Imad Wasim has the air and confidence of a natural leader. A long-term captain of the Pakistan Under-19 side, he has also led Islamabad in both first-class and limited-overs cricket, and captained sides in the PCB Patron's Trophy. In the midst of his match-winning spell of left-arm spin in the first T20I against Zimbabwe, however, Wasim was quite happy to follow the plans laid out to him by his captain and coaches.
"Whatever is required, I do," Wasim said. "Whatever my captain tells me, I do that." He was deployed early against Zimbabwe opener Chamu Chibhabha, who has a reputation for preferring pace on the ball, and insisted "the coaching staff and captain were part of that decision."
Despite his respectful deference, Wasim is also a street-smart cricketer who has played the game professionally for almost a decade. On current evidence, he could be around for a lot longer. "Look, I've been playing cricket for ten years now," he said. "First-class, and before that Under-19, so there is a bit of pressure coming into international cricket but I played in Sri Lanka, and against Zimbabwe at home, so I think I can cope with it now."

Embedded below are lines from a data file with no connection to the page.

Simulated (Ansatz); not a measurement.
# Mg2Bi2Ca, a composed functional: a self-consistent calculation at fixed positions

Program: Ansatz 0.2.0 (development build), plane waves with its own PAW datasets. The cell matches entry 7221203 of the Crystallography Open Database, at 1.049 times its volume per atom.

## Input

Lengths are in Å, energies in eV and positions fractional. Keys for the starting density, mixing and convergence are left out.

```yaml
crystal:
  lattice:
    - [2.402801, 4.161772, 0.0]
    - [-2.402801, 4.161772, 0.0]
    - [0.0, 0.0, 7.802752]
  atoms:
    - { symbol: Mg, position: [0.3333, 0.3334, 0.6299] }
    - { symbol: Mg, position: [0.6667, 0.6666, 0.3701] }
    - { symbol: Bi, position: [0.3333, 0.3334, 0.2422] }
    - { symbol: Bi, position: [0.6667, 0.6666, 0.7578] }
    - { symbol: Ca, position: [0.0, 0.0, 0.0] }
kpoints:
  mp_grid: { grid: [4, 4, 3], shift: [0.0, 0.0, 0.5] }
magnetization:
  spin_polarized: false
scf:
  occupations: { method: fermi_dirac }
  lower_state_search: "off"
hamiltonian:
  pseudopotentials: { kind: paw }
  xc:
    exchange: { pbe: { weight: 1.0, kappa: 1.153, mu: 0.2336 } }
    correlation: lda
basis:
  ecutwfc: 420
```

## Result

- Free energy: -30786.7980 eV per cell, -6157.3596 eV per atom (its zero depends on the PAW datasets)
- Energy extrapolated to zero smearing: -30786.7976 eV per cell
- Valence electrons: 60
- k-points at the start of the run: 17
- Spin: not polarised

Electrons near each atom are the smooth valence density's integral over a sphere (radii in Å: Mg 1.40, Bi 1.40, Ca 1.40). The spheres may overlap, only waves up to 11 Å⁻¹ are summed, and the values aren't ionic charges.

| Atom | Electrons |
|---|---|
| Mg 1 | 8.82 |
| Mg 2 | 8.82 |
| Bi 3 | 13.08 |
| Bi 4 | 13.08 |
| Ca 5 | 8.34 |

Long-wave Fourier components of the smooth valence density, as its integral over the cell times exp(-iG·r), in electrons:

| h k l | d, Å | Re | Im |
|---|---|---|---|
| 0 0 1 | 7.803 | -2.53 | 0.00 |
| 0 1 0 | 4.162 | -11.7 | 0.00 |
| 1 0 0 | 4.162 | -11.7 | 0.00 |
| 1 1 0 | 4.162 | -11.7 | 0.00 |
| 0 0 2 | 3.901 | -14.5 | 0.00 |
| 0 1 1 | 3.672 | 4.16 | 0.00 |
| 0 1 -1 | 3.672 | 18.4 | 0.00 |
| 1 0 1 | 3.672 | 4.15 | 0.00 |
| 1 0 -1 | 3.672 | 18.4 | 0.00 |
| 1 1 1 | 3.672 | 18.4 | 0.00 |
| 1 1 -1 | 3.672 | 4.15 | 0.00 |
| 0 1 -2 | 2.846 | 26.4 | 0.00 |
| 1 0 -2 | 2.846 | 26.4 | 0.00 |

Wasim's international debut came against Zimbabwe at home in May, in the second Twenty20 international. He had been selected on the basis of his all-round performances for Pakistan A. On a flat track at the Gaddafi Stadium in Lahore, he bowled only two overs but played a more vital hand with the bat as Pakistan snuck home by two wickets.
There were also some handy runs from him today, the best of which was a mighty loft down the ground for one of only four sixes in the entire match. It's clearly a stroke he's worked on: at Saturday's centre net he spent the best part of an hour practising it. His 19 runs off 12 balls were crucial in a low-scoring game.
"The wicket was not as good as we felt it was at the start, so I felt our score was okay," Wasim said. "And to win by 20 or so runs in a low-scoring game is a convincing win."
Wasim's all-round contributions included two run-outs, but it was his bowling which was most eye-catching. Though the wicket was taking spin, it was his drift which caused the most trouble. "The pitch was a bit slow, and it was spinning a lot, but you still have to bowl in good areas," he said. "I use spin and drift, I do both. But was I using drift as a weapon today? Yes, definitely."